Dette var en av grunnene til at SIFO ønsket å fokusere på klær og utstyr for friluftsliv og fritidsbåter når vi i 2008, igjen sammen med VF gikk i gang med et nytt prosjekt Leisure and Sustainable Development: part of the problem or part of the solution? I dette prosjektet, også finansiert av NFRs miljøprogram ønsker vi å studere denne veksten nærmere. Med spørsmål som hva veksten består og hvorfor den skjer? Hva slags debatter om miljø dette forbruket reiser? Eller om veksten i fritidsforbruk foregår uten at den miljøbelastningen den fører til blir tema?

Vi ønsket også å forstå mer om forholdet mellom denne forbruksveksten og endringer i friluftslivet. Hva betyr flere, og eller større båter for båtlivet både som ideologi og praksis, og hva betyr mer og eller dyrere utstyr for friluftslivet generelt. Dette kan dreie seg om endringer i selve aktivitetene, og om rekruttering og utestengelse fra dem. Økt utstyr krever kunnskap, plass og penger. Et foreldrepar i Geilos alpinanlegg fortalte at familien hadde kuttet ut langrenn fordi de mente det var så mye utstyr som måte kjøpes og holde seg oppdaterte på. I slalåmbakken kunne de i større utstrekning bruke det utstyret de hadde. En spesialisering av utstyr kan slik dette eksemplet viser føre til en spesialisering i forhold til deltagelse i aktivitetene.

Jeg vil gjerne understreke at dette prosjektet ikke er ferdig, og at mange av spørsmålene – som dette om spesialisering og rekruttering ikke kan besvares nå. Og heller ikke kan komme til å bli besvart utførlig tatt prosjektets økonomiske rammer i betraktning. I dette fordaget vil jeg begrense meg til å diskutere et spørsmål: Hva er en anledning, og hva er forholdet mellom anledning og spesialisering?

Denne foredragsteksten er en del av papporten fra konferansen Forskning i friluft 2009 og utgitt av FRIFO, Friluftslivets fellesorganisasjon. Hvis du har behov for å lese den i sin helhet, ta gjerne kontakt med oss.
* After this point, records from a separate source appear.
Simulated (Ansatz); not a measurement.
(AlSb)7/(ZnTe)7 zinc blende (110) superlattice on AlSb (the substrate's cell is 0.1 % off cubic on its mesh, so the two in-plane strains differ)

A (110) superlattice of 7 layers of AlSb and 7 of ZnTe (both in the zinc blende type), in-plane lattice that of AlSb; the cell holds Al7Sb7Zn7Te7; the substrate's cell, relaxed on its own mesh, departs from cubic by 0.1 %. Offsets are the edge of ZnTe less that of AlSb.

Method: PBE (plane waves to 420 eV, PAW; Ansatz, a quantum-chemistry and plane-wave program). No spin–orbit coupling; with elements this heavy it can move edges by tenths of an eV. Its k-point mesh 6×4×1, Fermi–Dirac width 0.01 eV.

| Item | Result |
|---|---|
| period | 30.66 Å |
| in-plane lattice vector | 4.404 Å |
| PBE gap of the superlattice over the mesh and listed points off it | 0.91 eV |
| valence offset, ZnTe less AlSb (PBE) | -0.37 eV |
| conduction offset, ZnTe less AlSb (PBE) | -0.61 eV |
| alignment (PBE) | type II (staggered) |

Reparasjon og gjenbruk i 1900-tallets håndarbeidsbøker

Ingun Grimstad Klepp


For våre formødre utgjorde vedlikehold og reparasjoner av tekstiler en stor og tidkrevende del av husarbeidet. Tiden som har blitt brukt på dette har minket betraktelig i løpet av 1900-tallet (Avdem og Melby 1985, Hagemann & Roll-Hansen 2005, Sæbø 1986, Lingsom & Ellingsæter 1983). Fra å ha utnyttet alt til siste trevl, sies det ofte at ingen reparerer noen ting lenger. Slike absolutte påstander er sjelden riktige, og noe gjøres fortsatt, delvis på andre måter enn før (Klepp 2001 og 2002). I denne artikkelen skal vi ikke se på hva som er blitt gjort – eller gjøres, men hvordan ulike teknikker har blitt omtalt og formidlet i samtiden. Hva slags teknikker fantes på 1900-tallet for å ta vare på tekstilene, og hvordan endret de seg i dette århundret? Når skjedde disse endringene, og hva har til en vært tid vært ansett som viktig å lære bort? Kildene til å besvare disse spørsmålene er 80 håndarbeidsbøker, alt fra store oppslagsverk, til enkle mønstersamlinger. Dette er supplert med noen årganger av medlemsbladet for Husmorforbundet –, Husmoderen, Arbeidermagasinet – senere Magasinet for alle, håndarbeidsbladet Alt om håndarbeid og Kvinner og Klær. All omtale av teknikker for reparasjon og gjenbruk er er registrert og analysert ut fra spørsmålene hvordan teknikken har blitt presentert og hva hensikten har vært med dem. Analysen får dermed også frem forfatteres og utgivers holdninger til bruken av dem. Dette vil bli sett på som måter å forstå teknikkene i samtiden. Med samtiden menes her det tiåret publikasjonen ble utgitt. Analysen av håndarbeidsbøkene og bladene vil bli organisert i noen hovedtyper teknikker for å økonomisere med tekstiler. Men først vil jeg kort beskrive litt av den tekstile hverdagen bøkene og bladene ble brukt innenfor.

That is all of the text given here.